However,
this has been a slow and difficult task due to the popularity of
cigarettes, their addictive nature and the power of tobacco
companies. Compared with other risks, however, the ones posed by
cigarettes are easy to control, as
Beck illustrates.
To begin with, the cost of regulation is relatively cheap.
Environmental risks, in comparison, are potentially devastating but
the price to solve the problem is often too great to warrant action.

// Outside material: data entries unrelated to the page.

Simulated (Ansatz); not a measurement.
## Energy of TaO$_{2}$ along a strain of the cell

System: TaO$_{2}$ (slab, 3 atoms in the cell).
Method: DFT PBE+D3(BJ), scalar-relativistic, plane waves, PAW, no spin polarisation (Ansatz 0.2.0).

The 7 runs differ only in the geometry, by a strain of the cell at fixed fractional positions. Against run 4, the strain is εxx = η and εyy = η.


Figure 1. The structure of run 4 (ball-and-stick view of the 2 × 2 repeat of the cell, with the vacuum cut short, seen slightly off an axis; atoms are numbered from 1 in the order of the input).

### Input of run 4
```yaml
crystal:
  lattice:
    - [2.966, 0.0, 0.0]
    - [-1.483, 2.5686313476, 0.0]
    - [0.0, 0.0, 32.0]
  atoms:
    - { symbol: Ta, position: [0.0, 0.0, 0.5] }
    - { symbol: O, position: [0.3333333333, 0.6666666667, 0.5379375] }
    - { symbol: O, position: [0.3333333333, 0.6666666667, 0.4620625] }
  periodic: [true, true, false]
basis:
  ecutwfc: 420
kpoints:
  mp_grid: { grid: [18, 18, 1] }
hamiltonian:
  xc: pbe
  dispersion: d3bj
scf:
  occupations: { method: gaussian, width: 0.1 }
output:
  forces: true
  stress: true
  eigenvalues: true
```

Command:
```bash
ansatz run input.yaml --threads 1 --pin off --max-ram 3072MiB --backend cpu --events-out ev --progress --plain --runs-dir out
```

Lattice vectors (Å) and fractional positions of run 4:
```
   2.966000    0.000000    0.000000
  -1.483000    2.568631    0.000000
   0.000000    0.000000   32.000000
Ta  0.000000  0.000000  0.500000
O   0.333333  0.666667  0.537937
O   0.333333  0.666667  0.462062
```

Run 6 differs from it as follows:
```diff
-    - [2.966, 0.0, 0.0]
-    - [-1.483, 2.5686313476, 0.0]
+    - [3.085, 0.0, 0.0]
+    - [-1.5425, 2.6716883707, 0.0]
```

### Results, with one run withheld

Secondly, the reach of other risks are global, and as such, difficult
to tackle without international co-operation. Thirdly, cigarettes are
not as integrated into our lives as mobile phones for instance. We
might find these a lot more difficult to regulate if they are found
to pose serious health risks. Finally, the health threats caused by
cigarettes are indisputable, even by pro-tobacco lobbyists.
Sometimes,
experts disagree with other experts on matters of grave importance.
A no-win situation may be presented to the minister tasked with
enforcing regulation when the jury is hung as to whether a risk
exists at all. They may declare a risk so that the public is saved
from the hazard. But, if the risk is later found to be baseless, the
minister could be accused of scaremongering. On the other hand, if
the minister, supported by the opposing camp of scientists, reassures
the public that the risk is negligible and things turn out otherwise,
not only do they face the consequence of the hazard, they may also be
accused of a cover-up.

The
regulation of cigarettes is a good illustration of notions of
technological risk, choice and control, ideas introduced by writers
such as Anthony
Giddens.
Advances in science and technology have given us an unprecedented
abundance of choice, without which, according to Giddens, we would
not feel the effects of risk quite so painfully. Due to liberation
from traditional pathways we are confronted by choice from the moment
we wake up. Should you eat bacon and eggs for breakfast or muesli and
yoghurt? Should you drive or take the train? Should you work in an
office or a factory? Should you light a cigarette or abstain?
Unfortunately, you now know that these choices are laden with risk,
and without God, the devil or sin or any other external source to
which you may attribute blame for the evils of the world, the weight
of the decision lies firmly on your shoulders. This is a process
Ulrich
Beck calls
individualization which heightens our sense of risk. Smoking
cigarettes is now a risky business, not for the dangers it entails,
which remain the same, but for the way its dangers are perceived.

According
to Giddens, our sense of risk is "bound up with the aspiration
to control and particularly with the idea of controlling the future"
which further compounds our sense of risk by creating material
man-made dangers. The paradox is that we often turn to technology,
further control, to save us from these dangers, which in turn creates
its own risks. For instance, while nuclear power reduces the risk of
producing carbon emissions and using unsustainable resources through
burning fossil fuels, its own risks have been powerfully demonstrated
by events such as the
Chernobyl disaster (1986),
the
Three Mile Island accident (1979) and
the more recent Fukushima
Daiichi nuclear disaster (2011). We
have become trapped in a self-reflexive loop where the control of one
risk results in the generation of a new one.
While
the regulation of cigarettes may seem benign in comparison, it is a
solution to a technological problem which may bring about its own set
of risks such as infringement of liberty for smokers, an increase in
cigarettes on the black market, loss of tax revenue to the government
and an increase in pension expenditure as the population ages. From
this perspective, the desire to regulate cigarettes is itself borne
out of a dangerous cultural addiction to control. Is there a solution
to this? Or are we caught in an inescapable paradox where any attempt
to fix our situation exacerbates it?